[DISCUSS] Could we have a different ANN algorithm for Learned Sparse Vectors?
Description
Learned Sparse Vectors claim to combine the benefits of sparse (i.e. lexical) and dense (i.e. vector) representations
From https://en.wikipedia.org/wiki/Learned_sparse_retrieval:
Learned sparse retrieval or sparse neural search is an approach to text search which uses a sparse vector representation of queries and documents.[1] It borrows techniques both from lexical bag-of-words and vector embedding algorithms, and is claimed to perform better than either alone. The best-known sparse neural search systems are SPLADE[2] and its successor SPLADE v2
From https://zilliz.com/learn/enhancing-information-retrieval-learned-sparse-embeddings:
Learn sparse embeddings denote sparse vector representations of data crafted through sophisticated machine learning models such as SPLADE and BGE-M3. Unlike traditional sparse vectors, which rely solely on statistical methods like BM25, learned sparse embeddings enrich the sparse representation with contextual information while retaining keyword search capabilities. They can discern the significance of adjacent or correlated tokens, even if not explicitly present in the text, resulting in a "learned" sparse representation adept at capturing relevant keywords and classes.

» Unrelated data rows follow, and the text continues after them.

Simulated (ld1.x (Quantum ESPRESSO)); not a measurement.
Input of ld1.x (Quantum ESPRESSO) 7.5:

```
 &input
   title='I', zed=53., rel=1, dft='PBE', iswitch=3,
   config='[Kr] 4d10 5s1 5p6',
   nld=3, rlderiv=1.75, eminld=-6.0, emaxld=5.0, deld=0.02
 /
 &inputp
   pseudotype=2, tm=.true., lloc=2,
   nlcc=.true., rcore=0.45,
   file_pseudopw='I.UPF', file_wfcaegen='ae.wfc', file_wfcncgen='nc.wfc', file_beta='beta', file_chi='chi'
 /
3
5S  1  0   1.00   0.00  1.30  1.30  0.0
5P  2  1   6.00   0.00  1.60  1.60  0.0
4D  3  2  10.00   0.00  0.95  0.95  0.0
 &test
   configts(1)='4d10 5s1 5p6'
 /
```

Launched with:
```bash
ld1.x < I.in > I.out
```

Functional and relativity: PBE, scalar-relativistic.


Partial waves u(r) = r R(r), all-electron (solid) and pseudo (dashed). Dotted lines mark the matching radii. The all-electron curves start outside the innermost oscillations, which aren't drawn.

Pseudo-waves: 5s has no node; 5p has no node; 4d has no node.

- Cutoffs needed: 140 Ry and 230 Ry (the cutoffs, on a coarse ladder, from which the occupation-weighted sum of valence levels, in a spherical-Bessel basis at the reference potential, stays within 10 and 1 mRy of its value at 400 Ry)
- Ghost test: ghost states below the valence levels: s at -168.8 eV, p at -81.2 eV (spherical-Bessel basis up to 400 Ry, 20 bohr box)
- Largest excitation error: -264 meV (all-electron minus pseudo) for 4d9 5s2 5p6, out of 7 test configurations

A famous model for such sparse representations of documents is SPLADE (https://github.com/naver/splade)
Paper
Came across Efficient Inverted Indexes for Approximate Retrieval over Learned Sparse Representations (https://arxiv.org/pdf/2404.18812) which shows promising benchmarks for KNN search over learned sparse vectors:
Experimental results show average per-query latency in microsecond territory on various sparse embeddings of Ms Marco. Impressively, Seismic outperforms the graph-based winning solutions of the BigANN Challenge by a factor of at least 3.4 at 95% accuracy on Splade and 12 on Efficient Splade, with the margin widening substantially as accuracy increases. Other baselines, including state-of-the-art inverted index-based algorithms, are consistently one to two orders of magnitude slower than Seismic
Figure 3 in the linked paper summarizes the design of the algorithm:
The design of Seismic. Inverted lists are independently partitioned into geometrically-cohesive blocks. Each block is a set of document identifiers with a summary vector. The inner product of a query with the summary approximates the inner product attainable with the documents in that block. The forward index stores the complete vectors (including values).
Learned Sparse Vectors seem to be naturally compatible with inverted indexes, and many aspects of the algorithm are already implemented in Lucene Could we use this for faster KNN search when sparse vectors are used?
What I wonder is: how can Lucene help with this? I feel like we have all the primitives available to enable Splade-style search and retrieval, but maybe there is something missing? IIRC there needs to be a per-term score, but I think we do have the ability to store custom term frequencies and to override similarity in order to do the appropriate combination of these term scores, so I think those are the ingredients needed for this. Maybe it's a case of trying it and seeing if there are some features it would be helpful to embed in the Lucene layer, or if indeed we can build this "on top"?
There might be a better format than just terms. But I would assume the bipartite graph stuff would help here.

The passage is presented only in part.